In our culture we seem to put a great deal of importance to intelligence. But is that the greatest human attribute? Certainly intelligence has enabled us to develop science and technology as well as solving many of the problems the universe has thrown at us. But it has also created weapons that have killed millions, wiped out whole species and tyrannised. Intelligence has created ways of being mean, cruel and plain nasty.
We also value hard work and application.
We value creativity in all its many forms.
We reward strength and physical skill.
We are moved by oratory.
We are rocked by musical skills.
We put a lot of emphasis on beauty and physical perfection.
We like the ability to solve problems.
We value sexual prowess.
We appreciate humour.
We like people who exude confidence and authority.
We greatly admire and bow to leadership qualities.
In the past we maybe valued bravery more.
Piousness used to be considered one of the greatest attributes.
Reliability is thought important.
But no I do not think any of these are the greatest attributes despite the way our society rewards these attributes. The highest paid people in our world are the politicians, leaders of companies, entertainers, bankers, sportsmen and women, musicians, models, film stars, comedians and artists. The people who display many of the attributes above. Somehow I do not think this is right. The huge rewards for those attributes seems wrong to me. Have we got our priorities wrong?
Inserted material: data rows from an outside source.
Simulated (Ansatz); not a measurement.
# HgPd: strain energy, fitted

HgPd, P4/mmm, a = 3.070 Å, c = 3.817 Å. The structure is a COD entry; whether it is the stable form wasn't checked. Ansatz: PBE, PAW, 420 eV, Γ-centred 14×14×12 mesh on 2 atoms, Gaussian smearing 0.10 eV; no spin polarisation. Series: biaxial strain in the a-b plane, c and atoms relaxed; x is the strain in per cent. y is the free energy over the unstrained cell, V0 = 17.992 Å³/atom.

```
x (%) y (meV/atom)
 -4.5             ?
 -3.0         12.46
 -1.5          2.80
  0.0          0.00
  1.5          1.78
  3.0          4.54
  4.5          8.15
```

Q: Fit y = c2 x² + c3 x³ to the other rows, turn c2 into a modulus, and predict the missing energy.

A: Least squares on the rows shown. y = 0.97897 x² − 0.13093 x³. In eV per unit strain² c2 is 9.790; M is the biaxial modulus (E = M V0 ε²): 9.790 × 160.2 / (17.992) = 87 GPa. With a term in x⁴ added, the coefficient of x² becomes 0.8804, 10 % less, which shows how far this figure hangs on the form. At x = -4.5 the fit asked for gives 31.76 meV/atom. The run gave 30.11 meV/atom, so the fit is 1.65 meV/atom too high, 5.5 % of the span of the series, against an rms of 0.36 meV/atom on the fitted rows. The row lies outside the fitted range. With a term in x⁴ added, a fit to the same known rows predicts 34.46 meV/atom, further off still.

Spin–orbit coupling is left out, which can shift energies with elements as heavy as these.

At school, a long time ago, there was a class I taught which was quite a handful. There were a number of highly intelligent people and a lot of great athletes and musicians. But one day we were all talking and they decided that the most valuable member of the group was a lad who was probably the least intelligent and most useless at sport or creativity. He was a big uncoordinated dopy looking guy. But he always had a big smile, would do anything to help anyone and was the most friendly congenial person you could ever hope to meet. If you were in trouble you knew he would be there to help. He had more important qualities. He might not have been clever, good looking, highly skilled in anything, but he certainly had something.
No – for me the most important human attributes are centred around caring, compassion, empathy, respect and that willingness to help others.
It seems strange to me that the professions that display these qualities – nursing, social care, teaching, fire-service, environmentalists, farmers and others – are ones that are not well rewarded or held in great esteem.
I would ask once more – have we got our priorities right?